After the success he has had – leading Uruguay to a first World Cup quarter-final in four decades, a first semi since 1954 – embarking on a second four-year cycle is a clear risk and, in their two games in the tournament so far, Tabárez's side have yet to win. A victory against a weakened Mexico in their final group game will carry them to the quarter-final, but they are some way short of the heights they reached in South Africa, when Diego Forlán was named player of the tournament.
Forlán himself has been lively, much sharper than he looked in a disappointing season for Atlético Madrid, while Luis Suárez has been superb, scoring the equaliser against Peru in Uruguay's first game and laying on Alvaro Perreira's goal against Chile on Friday. Edinson Cavani, perhaps, has not lived up to the standards he set for Napoli last season, but, for once, Uruguay's problem is at the other end of the pitch.
Uruguayan football has always been noted for its garra– a word that translates literally as "claw", but which, in a football context, has come to mean a combination of hardness, resolve and streetwiseness.
That has led in the past to excessive physicality, but Tabárez's interpretation is rather more nuanced. On the wall of his house in Montevideo hangs a plaque bearing the motto: "One must toughen oneself without ever losing tenderness." It is a line attributed to Che Guevara and marks El Maestro, as Tabárez is known, in the grand tradition of left-leaning South American footballing intellectuals. It also seems to summarise his footballing philosophy: he prioritises defensive rigour while still encouraging his teams to play with a certain swagger.
With his neatly parted grey hair, navy or grey jacket and striped tie, he resembles the precinct chief in a 70s cop show, but he is one of football's great thinkers, somebody who regards the game as a part of culture to be discussed and debated. "You mustn't demonise the word defence," he has said. "When a coach wants to be popular, they say they are an attacking coach. When a coach says he is defensive, it is assumed something is lacking. But we have good attackers and we insist on the intelligence of players knowing when to attack and when to defend. This is a virtue. It is not a crime to be strong in defence."

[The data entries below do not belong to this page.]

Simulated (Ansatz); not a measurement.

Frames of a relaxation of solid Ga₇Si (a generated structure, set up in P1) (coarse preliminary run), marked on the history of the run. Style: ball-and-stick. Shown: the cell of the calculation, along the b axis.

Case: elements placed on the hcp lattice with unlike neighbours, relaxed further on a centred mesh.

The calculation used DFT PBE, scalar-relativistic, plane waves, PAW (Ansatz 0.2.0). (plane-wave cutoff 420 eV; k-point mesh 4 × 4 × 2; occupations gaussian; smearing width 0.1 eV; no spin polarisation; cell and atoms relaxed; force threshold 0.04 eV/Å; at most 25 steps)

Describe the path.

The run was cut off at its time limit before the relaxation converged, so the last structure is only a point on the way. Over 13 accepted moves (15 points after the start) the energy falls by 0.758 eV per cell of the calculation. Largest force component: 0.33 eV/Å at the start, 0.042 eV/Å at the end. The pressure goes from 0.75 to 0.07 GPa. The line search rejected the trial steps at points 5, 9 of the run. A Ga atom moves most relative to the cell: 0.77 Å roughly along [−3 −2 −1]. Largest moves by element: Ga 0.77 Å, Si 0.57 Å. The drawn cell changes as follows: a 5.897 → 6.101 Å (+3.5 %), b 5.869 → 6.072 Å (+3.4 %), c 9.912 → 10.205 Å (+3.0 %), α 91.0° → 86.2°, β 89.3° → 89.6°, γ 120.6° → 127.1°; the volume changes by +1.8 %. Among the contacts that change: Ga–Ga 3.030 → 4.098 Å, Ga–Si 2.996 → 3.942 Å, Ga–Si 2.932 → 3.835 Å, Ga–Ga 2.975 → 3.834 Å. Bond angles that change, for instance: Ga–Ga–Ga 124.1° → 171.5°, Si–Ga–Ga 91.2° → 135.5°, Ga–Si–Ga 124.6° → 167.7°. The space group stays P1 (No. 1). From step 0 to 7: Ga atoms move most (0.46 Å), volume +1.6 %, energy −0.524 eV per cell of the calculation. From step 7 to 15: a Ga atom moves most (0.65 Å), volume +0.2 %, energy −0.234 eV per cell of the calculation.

The problem is that this Uruguay do not look strong in defence. Paolo Guerrero's goal for Peru was the result of Mauricio Victorino and Diego Lugano playing a ridiculously high offside line, and that seemed to create doubt in that game as to the positioning of the back four. It returned against Chile after the introduction of Jorge Valdivia. Tabárez seemed to have won the tactical battle by replacing the injured Cavani with Alvaro González and switching from 4-3-3 to 4-4-2, which had the effect of freeing Suárez from the left flank to float more centrally and of liberating Perreira to attack on the left, circumventing Chile's narrow midfield. It was the two who combined for the goal. But when Valdivia came on, suddenly Uruguay looked shaky again, the gap between back four and midfield a particular worry.
As the grandees have struggled, Chile have probably been the most impressive side at the Copa América so far. Marcelo Bielsa may have gone, and with it his radical pressing, but under the Argentinian Claudio Borghi the attacking approach remains. Suárez commented that the Uruguay-Chile game saw "two teams who wanted to win", which has certainly not been the case in every game so far in this tournament, but more than that it showcased two teams with a clear idea of how they might go about doing so.
Chile are playing well and, while Uruguay have defensive issues, they can at least console themselves with the thought that they have started the tournament far more impressively than either Argentina or Brazil. It may not suit the marketing gurus, but if either can go all the way and prevent a third straight Argentina-Brazil final, it must be a positive for South American football as a whole.